China’s Religious Persecution Wrecks People’s Lives

Following CCP’s relentless crackdowns against The Church of Almighty God, numerous families are shattered as their loved ones are sent to prison for their faith.

by Deng Changlin 


An elderly woman awaiting her family
An elderly woman awaiting her family (Photo from the Internet)

The Office of the United Nations High Commissioner for Human Rights reported that in 2014–2018, at least 500,000  members of The Church of Almighty God (CAG)—the largest Chinese Christian new religious movement and the single most persecuted religious group in China—had to flee their homes because of the CCP’s oppression. At least 6,132 CAG believers were arrested and 1,355 given prison sentences for their faith last year, according to the Church’s 2019 Annual Report.

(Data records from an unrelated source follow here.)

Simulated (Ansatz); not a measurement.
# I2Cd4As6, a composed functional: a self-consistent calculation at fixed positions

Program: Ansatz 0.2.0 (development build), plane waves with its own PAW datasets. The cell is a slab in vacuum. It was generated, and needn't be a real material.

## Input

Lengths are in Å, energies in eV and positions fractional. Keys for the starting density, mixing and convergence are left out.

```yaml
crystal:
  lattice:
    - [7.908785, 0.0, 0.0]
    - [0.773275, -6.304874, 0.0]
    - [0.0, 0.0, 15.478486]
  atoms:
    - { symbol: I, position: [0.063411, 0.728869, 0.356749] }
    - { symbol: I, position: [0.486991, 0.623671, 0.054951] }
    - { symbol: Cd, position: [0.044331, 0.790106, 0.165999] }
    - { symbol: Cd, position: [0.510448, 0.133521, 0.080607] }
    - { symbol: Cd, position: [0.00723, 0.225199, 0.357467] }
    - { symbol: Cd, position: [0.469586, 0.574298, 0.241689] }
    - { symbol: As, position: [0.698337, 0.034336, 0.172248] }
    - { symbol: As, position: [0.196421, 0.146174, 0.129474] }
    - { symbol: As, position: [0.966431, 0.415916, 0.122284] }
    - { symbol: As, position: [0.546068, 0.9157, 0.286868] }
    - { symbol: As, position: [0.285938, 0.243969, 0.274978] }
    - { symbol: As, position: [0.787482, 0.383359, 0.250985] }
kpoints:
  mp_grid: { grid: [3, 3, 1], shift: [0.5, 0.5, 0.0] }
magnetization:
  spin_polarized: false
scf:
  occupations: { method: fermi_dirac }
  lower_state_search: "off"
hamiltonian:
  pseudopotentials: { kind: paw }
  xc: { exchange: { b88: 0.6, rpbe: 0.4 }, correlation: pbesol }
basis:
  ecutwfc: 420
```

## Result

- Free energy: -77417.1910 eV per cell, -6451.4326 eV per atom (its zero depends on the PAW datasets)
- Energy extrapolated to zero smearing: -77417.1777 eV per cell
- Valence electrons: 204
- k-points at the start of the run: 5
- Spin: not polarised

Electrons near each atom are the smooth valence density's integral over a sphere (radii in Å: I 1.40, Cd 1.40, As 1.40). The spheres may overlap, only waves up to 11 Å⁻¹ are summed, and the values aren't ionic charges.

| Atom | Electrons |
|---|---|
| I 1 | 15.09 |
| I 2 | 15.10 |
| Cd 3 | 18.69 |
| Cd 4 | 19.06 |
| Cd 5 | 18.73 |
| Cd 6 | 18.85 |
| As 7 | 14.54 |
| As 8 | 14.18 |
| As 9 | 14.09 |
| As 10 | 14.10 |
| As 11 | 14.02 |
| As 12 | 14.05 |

Not only the sentenced believers but also their families endure tremendous hardships while their loved ones spend time in prison. Two relatives of CAG believers share their stories with Bitter Winter.

A mother waiting to reunite with her daughter

“Mom, don’t worry about me, stay alive and well,” a 60-plus-year-old woman from southeastern China recalled her daughter’s words when she visited her in prison last December. Her daughter and son-in-law, members of the CAG in their 30s, were arrested in 2018 during one of the CCP’s unified arrest operations targeting the CAG.

While the two were in pre-trial detention, the woman used connections and bribes trying to visit them. But she was told that she would never be able to visit them, regardless of how much money she spends, because of the central government’s directives demanding severe punishment for CAG members. Besides, such cases are jointly overseen by Office 610, People’s Procuratorate, and Public Security Bureau. Since her daughter and son-in-law were both Church leaders, they were expected to get hefty sentences, the woman was informed.

The warning proved to be foretelling: In September last year, charged with “using a xie jiao organization to undermine law enforcement,” the daughter was sentenced to four and a half years and her husband to nine years in prison. Eleven other CAG members were also given prison sentences that day.

After several rounds of attempts, the woman finally managed to see her daughter, who had been held for over one year in a detention house. “She must have lost at least 20 pounds,” the woman remembered thinking when she saw her daughter’s withered and yellow face. “She was tortured after her arrest, resulting in one of her legs being nearly crippled. I could hardly contain my tears how I wished to touch her hands to feel if they were cold when I saw her wearing a thin wadded jacket. But it was impossible because we were separated by glass and bars.”

The woman’s son-in-law was so skinny after the time in pre-trial detention that his father could hardly recognize him.

Worries about her daughter and son-in-law prevent the woman from sleeping, and her health, already weak from diabetes, has deteriorated. “I have to take good care of my health, but I can only think about my daughter and son-in-law returning home, so our family is reunited,” she said with expectation.

Children and mother left with no means to survive

In October last year, the police arrested a CAG member and her husband and then raided their house in the central province of Henan, confiscating all their savings of over 200,000 RMB (about $ 28,000).

“The police took away all my family’s savings, and my younger brother and I are left with no money,” the couple’s daughter, a high school student, lamented. “Our ailing grandma is almost 70 years old, and she has to work in a brickyard to earn our living. Her legs are covered with injuries, and her hands are blistered from carrying hot bricks.”

The girl said that she often imagines how the police torture and beat her parents. “I am so scared about their fate, and I sometimes worry that they will never come back home,” she added. “I also become absent-minded from missing my parents during classes in school and find it difficult to fall asleep. I am anxious about my 13-year-old brother, who is too young to take care of himself.”

She is also worried about her future. “I am implicated because of my mom’s belief in God,” the girl said. “I will be restricted from taking college entrance or civil service exams, which will hinder my future employment. My parents are innocent; they have done nothing wrong. The government took them away, merely for their belief.”